Saturday, August 23, 2008

This is a photo supposedly taken outside a Wal-Mart in Alabama. See if you notice the interesting feature of this redneck tanktop:


If you haven't caught it yet, look at the bottom strap. Yes, that says "Hanes" -- it's a pair of men's underwear. Hey, cheaper than shirts!

Tuesday, August 19, 2008

China claims the bronze in the men's trampoline with easily the greatest name in Olympic history.

Tuesday, August 12, 2008

Unlike my wife, who has been glued to the television in hopes of hearing Bob Costas screw up (it's a Canadian thing, apparently), I have only intermittently been watching what I have termed the 2008 Global Ignore Human Right Violations Fest in Beijing.

I have to hand it to the Chinese, though -- they have done a wonderful job with just unlimited funds, absolute control of the people and a blind eye from the rest of the world.

A nice set-up if you can get it.

On the sporting front, I have marveled at American Michael Phelps, who has not so much raced as destroyed his competition in the pool. He's a bit cocky (okay, more than a bit), but as Dizzy Dean once said, "It ain't bragging if you can back it up."

What I don't grasp is the 400-metre individual medley. Why on earth are people still doing the breaststroke, the backstroke and the butterfly? Isn't the point to go as fast as possible?

I mean, does anyone fall out of a boat and think, "Oh my God, I'll have to swim for it!" -- and then starting breaststroking madly?

I would liken it to putting Tyson Gay and the fastest men in the world on a track and then having a 400-metre race where the first 100 metres you skipped, the second 100 you ran backwards, the third 100 you crabwalked and finally got up and ran like hell for the final 100 metres.

Does that make sense?

I'll check in again in a day or two, or after I've had my fill of the NBC commentators trying to make men's basketball not seem like the ridiculous cakewake it will be.

Other notes:

* There's something fascinating about badminton. I think it has to do with how slowly the shuttlecock travels despite the tremendous amount of energy put into to smashing it back and forth. Nearly every shot is reachable, which translates into long rallies -- something I sorely miss in tennis.
* There's also something fascinating about the uniforms worn by female beach volleyball players, but I probably shouldn't discuss it any further.
* I rooted for the Chinese in the men's team gymnastics Monday night. I think collectively they might be the greatest group of athletes in the world, and not just because they seem to be able to withstand banging their junk on various pieces of equipment for long stretches at a time.
* What the hell is wrong with people in Cialis commercials? Does having an erection also make you monumentally stupid (don't answer that, ladies)?
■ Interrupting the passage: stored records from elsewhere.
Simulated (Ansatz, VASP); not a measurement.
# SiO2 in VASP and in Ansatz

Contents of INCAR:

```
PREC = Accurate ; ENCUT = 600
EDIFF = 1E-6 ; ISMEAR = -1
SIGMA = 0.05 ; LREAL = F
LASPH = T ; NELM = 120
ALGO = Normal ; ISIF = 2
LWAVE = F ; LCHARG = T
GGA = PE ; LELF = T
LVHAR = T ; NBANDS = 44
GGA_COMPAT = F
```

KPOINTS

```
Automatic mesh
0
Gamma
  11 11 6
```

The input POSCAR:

In the current spot, a man and a woman run around a house shutting off an overflowing bathtub, letting out a barking dog, flailing in a submerged front yard and pulling a burnt turkey out of a smoking oven. All that happened at once while you were thinking about having sex? Why were you running a bath at the same time a turkey dinner was about to be finished?

Seriously, they should just take my advice for their ads and take advantage of the double entendre in their brand.

"Need an erection? Cialis."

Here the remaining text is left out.